Posted on September 15, 2007 by Trystan
WTF

Seriously, why do you costumer folk love her? Nice books, but she made diagrams of clothing worn by mutant pygmies. Im-freakin’-possible to scale up from for real people, unless you enjoy frustration or are some kind of architectural genius.

I was seduced into thinking I might use those books for genuine costuming applications (as opposed to “ooo shiny!”) because I had such good results scaling up from Hunniset and the Tudor Tailor books. But those patterns are actually made for human beings, and, well, they’re real *patterns* not drawings of freaky antique clothing items that survived because they were too small to be worn out by people or they were bizarre examples that nobody wanted to scavenge into usable clothing for normal-sized people.

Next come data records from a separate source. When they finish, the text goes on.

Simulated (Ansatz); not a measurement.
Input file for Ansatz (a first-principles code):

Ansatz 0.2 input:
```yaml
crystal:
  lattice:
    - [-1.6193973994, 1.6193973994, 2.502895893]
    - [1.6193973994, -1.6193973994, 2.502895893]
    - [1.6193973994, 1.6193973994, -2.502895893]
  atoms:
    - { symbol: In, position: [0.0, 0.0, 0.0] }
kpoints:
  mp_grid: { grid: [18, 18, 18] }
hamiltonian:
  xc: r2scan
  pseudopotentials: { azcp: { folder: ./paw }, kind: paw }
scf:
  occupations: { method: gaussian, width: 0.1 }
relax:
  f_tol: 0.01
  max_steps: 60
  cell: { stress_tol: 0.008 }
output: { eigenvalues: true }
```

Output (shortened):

Oh, so can you guess how I ended up spending my last couple hours? Yeah. The sewing room garbage can overfloweth with muslin and tracing paper now because I tried to use the scale pattern from Janet Arnold for a caraco. Four pieces for a bodice? Who are you kidding? Even my flatter-shaped 16th-century bodice has five pieces. The Arnold caraco back pieces were way too skinny no matter how much I enlarged. Also, the skirting was extremely wasteful of fabric, which struck me as very odd in an era of narrow fabric widths and overall thrift and clever yardage use (according to Sally Queen, anyways). Jackets were supposedly popular with the middle-classes, so why waste all this width?

Anyway, after much annoyance and one wadding of the muslin in a ball and shoving it in the trash can, I finally decided to do what I’d said I might do in the first place: simply draw long, full caraco-style skirts onto the Butterick bodice pattern I used for Cosi Fan Tutte. The bodice fits like a dream (it’d better, after three muslins last year!) and has quite a few nods to historical accuracy so it does “pass” IMO.

Dug the muslin out so as to not waste *that* fabric, reused most of the pieces into the Butterick bodice, and *ta da* now I have a great caraco muslin. Just need to even the skirting hem, since I couldn’t decide where I wanted it to end. Plus I have to decide the front treatment — it’ll be zone-like, and I may want some little tabs on the bottom. Not sure.

Moral of the story: Patterns are my friend. Screw that drafting BS. Not like I’m a Clydesdale, y’know.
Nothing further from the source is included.